So read the invite to the 2012 Brucennial, an extravagant art celebration that kicked off Wednesday night and is currently on view at 159 Bleecker Street in Manhattan through April 20. The event was billed as not only an alternative to the Whitney Biennial but as a grander version of the last Brucennial, held in 2010.

Where that event promised to be “Harder. Better. Faster. Stronger,” the new incarnation came advertised as “Harderer. Betterer. Fasterer. Strongerer.”

Whether the Bruce High Quality Foundation—a wily young art collective “created to foster an alternative to everything,” according to its website—achieved this goal is up for debate. But there was unquestionably a lot of art to see. The space, a former theater turned pop-up retail venue, contained four separate floors of work by more than 380 artists.

On the barn-sized walls of the main room, large-scale paintings by Keith Haring, Damien Hirst, and Julian Schnabel rubbed up against more modest-sized works by Phillip Gabriel, Kathryn Kerr, and David Sherry, as well as scores of works by relative unknowns. The egalitarian display was reflected in the crowd below, where ‘80s art gods like David Salle and Francesco Clemente made small talk with 24-year-old Cooper Union grads.

An air of scrappiness prevailed. Artists’ names were penciled directly onto the wall beside their paintings, and at 7 p.m., an hour into the opening, a young woman with a fistful of sharpened No. 2 pencils was still at work on the wall text.

Some pieces were left nameless or intentionally mislabeled, as in the case of the highly recognizable spot painting attributed to someone named “Victoria Campbell.” At one point, when a nail pinning a watercolor by N. Dash to the wall came loose, a guy hammered it back in with the handle of his umbrella.

Many established members of the crowd found such D.I.Y. spirit invigorating.

“I’m just so impressed by the energy of this whole thing,” said Bob Colacello, the former editor of Interview Magazine, who added that the 2010 Brucennial is what finally “sold” him on both Vito Schnabel and the Bruces.

"I really like the energy here,” said Paolo Canevari, the dashing Italian artist and ex-husband of Marina Abramovic who had an octopus drawing up on the wall.

“Energy energy energy!” said the art critic Jerry Saltz as he squeezed his way through the crowd. He raised his eyes to the wall. “I think that’s a Richard Prince. Or maybe a [George] Condo?”

The Brucennial has evolved quite a bit in the five years since its inception. It originated with an interpretive performance of Cats, the popular Broadway musical, at the Bruces’ former headquarters in Bushwick. The following year, it relocated to the artist Ray Smith’s hangar-like studio in Gowanus, Brooklyn, where it took the name Smithumenta.

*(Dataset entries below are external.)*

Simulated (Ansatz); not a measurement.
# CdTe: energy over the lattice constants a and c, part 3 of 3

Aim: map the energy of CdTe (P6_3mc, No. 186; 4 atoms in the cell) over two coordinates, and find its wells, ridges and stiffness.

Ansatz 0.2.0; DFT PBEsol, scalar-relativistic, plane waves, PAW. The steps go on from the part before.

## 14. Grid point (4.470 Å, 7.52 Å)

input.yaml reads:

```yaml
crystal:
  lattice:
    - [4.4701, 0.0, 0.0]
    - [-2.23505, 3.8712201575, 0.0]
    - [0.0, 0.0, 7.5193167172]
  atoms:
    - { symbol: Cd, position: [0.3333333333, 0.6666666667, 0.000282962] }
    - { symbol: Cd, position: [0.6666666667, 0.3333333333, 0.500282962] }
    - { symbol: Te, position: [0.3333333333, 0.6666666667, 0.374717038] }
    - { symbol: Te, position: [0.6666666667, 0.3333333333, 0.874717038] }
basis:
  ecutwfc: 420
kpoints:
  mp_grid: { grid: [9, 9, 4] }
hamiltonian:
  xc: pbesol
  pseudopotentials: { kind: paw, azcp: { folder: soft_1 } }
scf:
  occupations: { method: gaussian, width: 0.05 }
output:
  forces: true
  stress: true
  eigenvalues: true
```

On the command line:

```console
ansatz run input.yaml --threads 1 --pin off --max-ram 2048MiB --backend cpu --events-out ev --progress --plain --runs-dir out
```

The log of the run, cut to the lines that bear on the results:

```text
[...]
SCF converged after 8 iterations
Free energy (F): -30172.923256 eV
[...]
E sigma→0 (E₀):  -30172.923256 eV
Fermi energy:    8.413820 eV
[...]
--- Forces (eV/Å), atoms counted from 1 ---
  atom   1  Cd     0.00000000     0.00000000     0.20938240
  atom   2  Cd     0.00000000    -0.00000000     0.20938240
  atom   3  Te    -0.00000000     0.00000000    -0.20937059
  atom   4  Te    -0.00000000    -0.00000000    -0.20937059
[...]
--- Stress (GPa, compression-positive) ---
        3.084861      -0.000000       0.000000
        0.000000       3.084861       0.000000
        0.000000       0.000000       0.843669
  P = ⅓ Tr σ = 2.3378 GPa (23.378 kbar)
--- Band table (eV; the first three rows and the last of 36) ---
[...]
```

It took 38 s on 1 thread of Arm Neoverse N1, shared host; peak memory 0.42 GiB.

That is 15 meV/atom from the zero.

“It was an exercise in how to properly curate an exhibition, which is through nepotism,” said Smith, who was standing next to one of his sculptures, a kind of hulking fertility goddess made out of stained plywood. He'd met the Bruces through one of his studio assistants. “We invited all of our friends, and it turned into this phenomenal kind of five-day-long party.”

In 2010, some of the Bruces’ work was chosen for the Whitney Biennial. The 2010 Brucennial was conceived partly as a form of participation in that show, but at an alternative location—specifically a 5,000-square-foot space at 350 Broadway lent by the real estate developer Aby Rosen.

Similar in theory to this year’s incarnation, the 2010 Brucennial drew mixed reviews. “[I]t felt, at least in preview, like the average bring-your-own-art bash crossed with a Whitney Biennial of, say 25 years ago,” wrote Holland Cotter in the New York Times.

Smith recalled another slight from a critic on the website ArtNet, who referred to the collective as the “Low Quality Douche Brigade,” a name he adores.

“I commend the Low Quality Douche Brigade,” Smith said, laughing. “There’s a sense of humor and a lightness to what they’re doing. And it’s obviously preferable to waiting around for a curator to see how or if you’ll fit into a show.”

Artists Malado Baldwin and Josh Krasner, each of whom had been invited to exhibit a painting this year, echoed Smith’s endorsement.

“It’s a non-snotty situation here,” said Baldwin, adding that she had already spoken to friends returning from that night’s concurrent opening at the Whitney Biennial. “They’ve been telling me how flatlined it was, and how it had this overarching curatorial theme that didn’t leave any breathing room. Here everything is really high-low, which I love.”

This was literally true. Whereas Baldwin’s psychedelic painting of a chair, entitled Throne of Power,almost grazed the 30-foot ceiling, Krasner’s piece hung at hip level. He winced as guests leaned and grazed against it en route to the bathroom around the corner.

Nearby, the young artists Loren Kramar and Ebecho Muslimova were examining a sculpture of a quarter-rainbow, created by their Cooper Union classmate Joe Kay, which lay 20 feet below a towering black painting by Jean-Michel Basquiat.

“Initially this was supposed to be a full circle, wasn’t it?” said Muslimova of the rainbow.

“It was,” said Kramar, shaking his head. “It really fucking was.”

The members of Bruce High Quality Foundation, though present, were not answering questions, as is their usual custom, but they responded later by email. Unlike the Whitney, they explained, the work at the Brucennial was for sale. As for the prices?

"For the most part that is left up to the individual artist," the Bruces wrote. "We're going to do our best to put interested collectors in touch directly with the artist[s]." Asked if they had individually exhibited their work in the show, they replied: “Being in the show is being Bruce.”

Guests stuck around long after the stated 9 p.m. curfew, filling the basement with cigarette smoke and leaving behind drifts of Pabst Blue Ribbon cans, the only alcoholic drinks available (Coke was on hand, too).

On my way out I ran into Ray Smith again. His sculpture, we both noticed, had a cigarette butt pressed between its lips.

“The Bruces did that,” he said, looking up. “They Brucified it.”